Against racism as side-effect

For several popular styles of political analysis, racism is always, by definition, a red herring. For doctrinaire class-first, class-only Marxism, racism can only ever be an epiphenomenon or an ideological distraction, and in more mainstream liberal discourse, something similar happens, though for different reasons: since it’s rude to accuse anyone of direct racism, politeness dictates that we go with more rational and respectable “economic anxieties.”

One corrolary of the latter theory is that racism should correlate closely with economic turmoil. Hence, for instance, Trump’s siren song only works because white America is being left behind, etc. I don’t think that makes sense of the data. If you’ll recall, there was a financial crisis of world-historical proportions in 2008, and later that year, a black man (who, for good measure, had the middle name of Hussein) was elected president. How could that happen if racial scapegoating correlates with white pain?
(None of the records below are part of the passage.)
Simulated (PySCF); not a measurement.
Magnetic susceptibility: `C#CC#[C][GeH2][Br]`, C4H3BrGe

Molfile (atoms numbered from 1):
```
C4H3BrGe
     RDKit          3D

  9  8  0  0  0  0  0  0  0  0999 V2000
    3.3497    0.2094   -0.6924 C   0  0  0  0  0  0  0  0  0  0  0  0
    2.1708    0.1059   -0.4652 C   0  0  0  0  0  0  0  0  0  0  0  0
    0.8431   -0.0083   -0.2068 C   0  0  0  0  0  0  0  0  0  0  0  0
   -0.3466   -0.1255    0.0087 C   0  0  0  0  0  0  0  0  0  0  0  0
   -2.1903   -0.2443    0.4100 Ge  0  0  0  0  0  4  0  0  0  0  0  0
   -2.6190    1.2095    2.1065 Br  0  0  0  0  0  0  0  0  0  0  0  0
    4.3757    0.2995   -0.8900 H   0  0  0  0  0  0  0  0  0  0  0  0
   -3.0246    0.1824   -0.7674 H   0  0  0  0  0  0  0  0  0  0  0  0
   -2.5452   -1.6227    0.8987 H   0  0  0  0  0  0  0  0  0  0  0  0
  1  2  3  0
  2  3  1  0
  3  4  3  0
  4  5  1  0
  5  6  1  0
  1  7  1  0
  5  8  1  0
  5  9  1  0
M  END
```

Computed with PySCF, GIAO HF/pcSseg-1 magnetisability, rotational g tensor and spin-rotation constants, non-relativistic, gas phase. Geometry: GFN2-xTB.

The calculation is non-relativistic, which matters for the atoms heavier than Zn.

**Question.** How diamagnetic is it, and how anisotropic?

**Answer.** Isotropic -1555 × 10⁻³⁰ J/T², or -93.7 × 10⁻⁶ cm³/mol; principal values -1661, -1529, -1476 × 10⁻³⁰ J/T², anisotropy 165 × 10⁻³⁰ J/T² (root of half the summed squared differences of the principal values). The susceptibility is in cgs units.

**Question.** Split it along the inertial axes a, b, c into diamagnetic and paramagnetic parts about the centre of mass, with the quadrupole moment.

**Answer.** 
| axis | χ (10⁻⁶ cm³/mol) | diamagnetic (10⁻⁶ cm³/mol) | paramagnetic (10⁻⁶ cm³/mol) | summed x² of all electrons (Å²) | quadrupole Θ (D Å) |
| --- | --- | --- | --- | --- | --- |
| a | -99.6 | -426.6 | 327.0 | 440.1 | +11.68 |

Things have gotten progressively worse on the race front even as the economy got better. No, it hasn’t gotten better as fast as anyone would like, and there are huge structural inequities built into the system. But again, the pain was worse during the actual world-historical financial crisis, and that was a relative low ebb of overt racism. It’s only now that unemployment has reached what counts as “normal” levels and economic growth is moving at a decent clip that we are seeing overt public racial scapegoating emerge as a successful political strategy among the relatively affluent.

It might just be the case that in a deeply racist country, racism has its own autonomous causality that can be decoupled from economics. Indeed, if anything the correlation over the course of the Obama years has been the reverse of the “economic pain causes racism” theory. It’s as though the crisis caused the country to largely put racism aside for a while — and now that white America is finding its feet, it can afford to indulge in the luxury of racial backlash again.

10 Responses to “Against racism as side-effect”

  1. George West Says:

    “we are seeing overt public racial scapegoating emerge as a successful political strategy among the relatively affluent.”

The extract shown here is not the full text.